Defendant made a motion for change of venue from Calhoun county, and filed affidavits in support thereof. This motion was opposed by the prosecuting attorney, and counter affidavits were filed. These affidavits do not appear in the record, although the argument in this court proceeded on the theory that they were of similar purport to those filed in the Ingham circuit on a similar motion, and which later affidavits are before us. The motion for a change of venue was denied, and a trial was had in Calhoun county resulting in a disagreement of the jury. The prosecuting attorney then made a motion for a change of venue which was granted and the case transferred to Ingham county over objection of defendant. Defendant sought a change of venue from Ingham county, after the case had reached that county, but this request was refused, and a trial was there had resulting in a verdict of guilty, followed by a life sentence. The case is before us on writ of error, with a record of 1,199 pages and upon 198 assignments of error.

Much of defendant's brief is devoted to the question of change of venue, and it is insisted that section 10 of Act No. 157, Laws of 1851, as amended (section 14563, C. L. 1915), in so far as it permits a change of venue in criminal cases on application of the people, offends both the state and federal Constitutions, and it is urged that, taking into consideration all of the opinions in the case of Glinnan v. Judge of Recorder's Court, 173 Mich. 674, 140 N. W. 87, it was so held in that case. While it is doubtless true that the Glinnan Case does modify the case of Lyle v. Cass Circuit Judge, 157 Mich. 33, 121 N. W. 306, it does not in any way modify the holding in People v. Peterson, 93 Mich. 27, 52 N. W. 1039, and People v. Fuhrmann, 103 Mich. 593, 61 N. W. 865. So far as the state Constitution is concerned, it must be held that the Peterson, Fuhrmann, and Glinnan Cases settle the constitutionality of this legislation, and long ago, in Gut v. State, 9 Wall. 35, 19 L. Ed. 573, it was settled by the Supreme Court of the United States that such legislation by a state presented no federal question. It was there said by Mr. Justice Field, speaking for the court:

‘Undoubtedly the provision securing to the accused a public trial within the county or district in which the offense is committed is of the highest importance. It prevents the possibility of sending him for trial to a remote district, at a distance from friends, among strangers, and perhaps parties animated by prejudices of a personal or partisan character; but its enforcement in cases arising under state laws is not a matter within the jurisdiction of the federal courts.’

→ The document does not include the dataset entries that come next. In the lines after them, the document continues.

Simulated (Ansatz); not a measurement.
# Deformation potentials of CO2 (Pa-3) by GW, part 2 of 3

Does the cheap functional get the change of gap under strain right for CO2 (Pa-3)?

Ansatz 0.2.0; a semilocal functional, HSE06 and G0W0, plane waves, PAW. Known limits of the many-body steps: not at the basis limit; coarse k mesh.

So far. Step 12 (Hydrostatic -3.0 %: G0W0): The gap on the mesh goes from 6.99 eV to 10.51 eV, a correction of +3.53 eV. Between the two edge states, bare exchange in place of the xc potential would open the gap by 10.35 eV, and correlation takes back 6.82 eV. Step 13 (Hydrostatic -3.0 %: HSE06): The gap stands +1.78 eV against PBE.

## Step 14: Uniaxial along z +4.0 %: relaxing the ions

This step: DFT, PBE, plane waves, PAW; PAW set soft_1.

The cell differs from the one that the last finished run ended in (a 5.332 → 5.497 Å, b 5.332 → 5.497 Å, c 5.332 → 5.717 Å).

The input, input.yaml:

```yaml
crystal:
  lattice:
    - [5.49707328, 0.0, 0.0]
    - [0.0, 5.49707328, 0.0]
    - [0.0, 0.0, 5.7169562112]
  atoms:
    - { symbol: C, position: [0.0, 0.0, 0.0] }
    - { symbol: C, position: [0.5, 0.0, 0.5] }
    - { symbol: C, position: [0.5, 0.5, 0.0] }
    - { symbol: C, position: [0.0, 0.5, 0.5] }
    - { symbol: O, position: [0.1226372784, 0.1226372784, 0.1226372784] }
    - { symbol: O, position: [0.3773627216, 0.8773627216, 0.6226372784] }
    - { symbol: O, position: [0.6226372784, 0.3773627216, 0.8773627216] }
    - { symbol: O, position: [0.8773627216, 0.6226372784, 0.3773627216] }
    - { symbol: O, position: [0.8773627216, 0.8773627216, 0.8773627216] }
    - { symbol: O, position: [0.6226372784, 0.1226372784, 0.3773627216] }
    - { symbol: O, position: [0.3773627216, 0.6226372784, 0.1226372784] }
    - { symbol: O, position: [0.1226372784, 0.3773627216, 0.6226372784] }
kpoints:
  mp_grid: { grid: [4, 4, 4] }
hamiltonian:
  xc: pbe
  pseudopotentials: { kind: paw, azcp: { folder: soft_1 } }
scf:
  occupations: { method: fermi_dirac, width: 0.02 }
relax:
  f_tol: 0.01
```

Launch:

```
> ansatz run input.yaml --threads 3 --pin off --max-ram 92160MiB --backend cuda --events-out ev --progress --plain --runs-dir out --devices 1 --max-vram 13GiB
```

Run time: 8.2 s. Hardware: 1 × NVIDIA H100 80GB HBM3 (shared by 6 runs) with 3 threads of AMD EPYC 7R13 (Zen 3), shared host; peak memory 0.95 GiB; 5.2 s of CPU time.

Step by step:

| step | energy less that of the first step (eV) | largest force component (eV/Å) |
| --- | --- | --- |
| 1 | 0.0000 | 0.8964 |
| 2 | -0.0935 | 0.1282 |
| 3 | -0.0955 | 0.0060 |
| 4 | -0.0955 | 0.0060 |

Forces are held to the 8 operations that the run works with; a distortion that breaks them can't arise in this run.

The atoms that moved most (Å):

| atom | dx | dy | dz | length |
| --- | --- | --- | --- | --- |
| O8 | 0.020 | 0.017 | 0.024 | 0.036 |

It must be held that this legislation offends neither the state nor the federal Constitutions. We do not overlook State v. Gossett, 117 S. C. 76, 108 S. E. 290, 16 A. L. R. 1299, upon which much reliance is placed by defendant's counsel. The opinion in that case is both forceful and able. But entirely different legislation was there before the court than is here involved. Under the act there before the court, the solicitor of the circuit was empowered, without any showing, to apply to the Governor to call a special term of court; the Governor was required to call such special term; and the Chief Justice was required to designate a disengaged circuit judge to hold the term. Under the act, the Governor and Chief Justice were but automatons in the hands of the solicitor. It was held that the legislation was invalid, and it was pointed out wherein it differed from former legislation, which permitted the courts to function in the discharge of judicial duties in their proper sphere. Here, while the motion is made by the prosecuting attorney, the court in the discharge of its judicial functions determines as a judicial question whether the motion shall be granted or denied, and the change is made by, and only by, an order of the court. The cases are clearly distinguishable.

But it is insisted the section is no longer in force. When the Judicature Act was passed, the provision stood as section 309, C. L. 1897, being section 10 of chapter 25 of that compilation, although it had been amended. By the Judicature Act (section 14465, C. L. 1915), chapter 25, ‘with the exception of section 309,’ was repealed. It is the contention of defendant's counsel that, if the Legislature desired to save this section, it should have re-enacted it under the provisions of section 21, art. 5, of the Constitution, which reads:

‘No law shall be revised, altered or amended by reference to its title only; but the act revised and the section or sections of the act altered or amended shall be re-enacted and published at length.’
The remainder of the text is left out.